Cuda interpolation & Monte Carlo

Hello,

I am currently implementing a linear interpolation in CUDA with the following code:

global void linearInterpolation(float* data, float* x_in, int lx_data) {

int j = threadIdx.x + blockDim.x * blockIdx.x;    
x_in[j] = singleInterp(data, x_in[j], lx_data);

}

device float singleInterp(float* data, float x, int lx_data) {

int i =0;
float res = data[0];
while(data[i] <= x) {
    i = i+1;
}
if (data[i] > x && i>0 && i<lx_data ) {
   float p = __fdividef(data[i + lx_data] - data[i+lx_data-1],(data[i] - data[i-1]));
   res =   __fmaf_rn(p,x-data[i-1],data[i+lx_data-1]) ;
   return res;
}    
if (i == lx_data)
    res = data[lx_data];

return res;  

}

I am using the function feval from matlab to do the computation. I would like to optimize this code but I have not a lot of ideas. Could someone please help me on this issue? I could beat the function interp1 from Matlab only for some very huge numbers of interpolations.

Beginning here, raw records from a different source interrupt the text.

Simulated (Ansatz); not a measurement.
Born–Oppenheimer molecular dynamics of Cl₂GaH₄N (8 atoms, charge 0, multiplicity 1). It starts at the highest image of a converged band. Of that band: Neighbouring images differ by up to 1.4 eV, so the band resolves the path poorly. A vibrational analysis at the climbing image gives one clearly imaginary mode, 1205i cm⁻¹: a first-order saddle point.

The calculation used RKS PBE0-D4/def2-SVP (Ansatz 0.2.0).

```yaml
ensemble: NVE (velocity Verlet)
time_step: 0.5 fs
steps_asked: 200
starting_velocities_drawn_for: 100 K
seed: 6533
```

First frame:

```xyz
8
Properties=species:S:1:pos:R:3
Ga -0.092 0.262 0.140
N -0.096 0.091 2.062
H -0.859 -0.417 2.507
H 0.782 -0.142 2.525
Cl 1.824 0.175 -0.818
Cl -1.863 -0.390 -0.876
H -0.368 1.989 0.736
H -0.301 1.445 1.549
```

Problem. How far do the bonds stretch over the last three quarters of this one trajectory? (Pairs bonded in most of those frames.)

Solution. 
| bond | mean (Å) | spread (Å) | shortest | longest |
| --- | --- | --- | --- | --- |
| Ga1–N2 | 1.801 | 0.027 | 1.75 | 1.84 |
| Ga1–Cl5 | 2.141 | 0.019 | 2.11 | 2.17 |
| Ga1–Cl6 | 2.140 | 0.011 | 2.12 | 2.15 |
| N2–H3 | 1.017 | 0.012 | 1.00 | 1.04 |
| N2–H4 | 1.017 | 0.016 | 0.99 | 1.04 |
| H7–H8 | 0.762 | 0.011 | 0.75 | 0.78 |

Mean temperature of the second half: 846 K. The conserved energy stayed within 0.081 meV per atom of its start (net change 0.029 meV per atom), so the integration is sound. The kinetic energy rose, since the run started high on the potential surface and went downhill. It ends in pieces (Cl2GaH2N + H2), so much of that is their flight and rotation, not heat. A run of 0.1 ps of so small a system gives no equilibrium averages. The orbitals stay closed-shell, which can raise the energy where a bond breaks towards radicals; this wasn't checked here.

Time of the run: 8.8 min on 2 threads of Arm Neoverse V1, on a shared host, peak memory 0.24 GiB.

I have another question regarding the way the threads are used in CUDA. Let’s say the following code which computes a Monte Carlo Simulation:

device float priceValue(float dt, float drift, float volatility,int j) {

unsigned int seed = (unsigned int) j;
curandState_t state;
curand_init(seed,0,0, &state);
float randomWalk = curand_normal(&state);
while (abs(randomWalk)> 1) {
    randomWalk = curand_normal(&state);
}
return exp((drift - volatility*volatility*0.5)*dt + randomWalk*volatility*sqrt(dt));   

}

global void Simulation(float* matrice, int nbreSimulation, int nPaths, float S0, float T, float drift, float volatility) {
int lx = (int)sqrt((float)sizeof(volatility)/sizeof(float));
float dt = T/nPaths;
int i = threadIdx.x + blockDim.x * blockIdx.x;
int j = threadIdx.y + blockDim.y * blockIdx.y;
int index = i + j*nbreSimulation;
if (index >= nbreSimulation)
matrice[index] = matrice[index - nbreSimulation]*priceValue(dt, drift,volatility , index);
}

And the following execution code :

spmd
kernelSimulation = parallel.gpu.CUDAKernel(‘Cuda_functions.ptx’, ‘Cuda_functions.cu’, ‘Simulation’);
kernelSimulation.ThreadBlockSize = 512;
nbreSimulation = 5;
nPaths = 1000;
S0 = 100;
T = 1.5;
drift = 0.05;
volatility = 0.25; % abs(gpuArray.randn(10,2,‘single’))/10;
matrice = S0*gpuArray.ones(nbreSimulation,nPaths, ‘single’);
[A] = feval(kernelSimulation,matrice, nbreSimulation, nPaths, S0,T, drift, volatility);
traj = gather(A);
end

The result is that the computations have not been done on the whole matrix (only the 511 st values of the matrix have been changed ) because of the number of threads that I have defined. How should I proceed to use for example only 512 threads on a 5x1000 matrix?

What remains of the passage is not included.